Along with the help of his former wife, Blake and Nikki have but only days to pull off the impossible heist or risk losing Lisa forever.

My Thoughts

A Toaster on Mars was a satirical and fun space adventure that will appeal to lovers of slapstick comedy. Set in the year 2509, it follows the storyline of Blake Carter, middle aged gruff agent who investigates universal temporal crimes and those beyond the capabilities of local law enforcement. Seeing Blake isn't all that likable as a character, thank goodness for his new partner, cyborg Nikki Steel. Nikki is a tough, no nonsense agent who plays by the rules. Thrown together, the two must hunt down the galaxy's most notorious criminal who plans to annihilate Earth through destroying all technological advances. But when Badde kidnaps Blake's daughter, they must work together with wanted villain or his daughter faces a life of torture.
'That's right', Badde said.
'I have an entire box set of The Brady Bunch and I'm prepared to use them.'
Although written as a middle grade slash early teen adventure, the main character is a middle aged, gruff man and his cyborg sidekick and unfortunately I tended to lose interest throughout. The reader experiences brief glimpses of Lisa's point of view as she's being held captive, but the main focus was placed on Blake's interstellar adventure. Like most readers, children and teens also enjoy being able to place themselves within a storyline and I feel as though that probably isn't the case here.

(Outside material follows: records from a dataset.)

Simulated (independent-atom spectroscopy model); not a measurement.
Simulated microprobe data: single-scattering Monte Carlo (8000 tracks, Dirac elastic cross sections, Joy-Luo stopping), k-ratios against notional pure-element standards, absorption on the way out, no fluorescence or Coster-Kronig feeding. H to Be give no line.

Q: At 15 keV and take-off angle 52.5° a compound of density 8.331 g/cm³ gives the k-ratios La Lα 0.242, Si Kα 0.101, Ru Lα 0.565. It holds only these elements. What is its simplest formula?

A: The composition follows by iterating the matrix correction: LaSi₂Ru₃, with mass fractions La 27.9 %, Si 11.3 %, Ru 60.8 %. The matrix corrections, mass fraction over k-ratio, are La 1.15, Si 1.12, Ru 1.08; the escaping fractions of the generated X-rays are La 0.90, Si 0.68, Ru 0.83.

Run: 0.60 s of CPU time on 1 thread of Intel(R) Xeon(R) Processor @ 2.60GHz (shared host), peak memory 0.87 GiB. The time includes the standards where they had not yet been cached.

The humour is silly slapstick, groan worthy dad jokes and eye rolling cliches but if the intended middle grade audience can forgive the abundance of adult characters, it's still an enjoyable read. With the only likable character being the villainous Badde, the humour didn't work for me unfortunately. I did enjoy the simplistic world building, especially Elvisworld, where Elvis impersonators have been imprisoned.

But strictly for the intended audience though I'm afraid.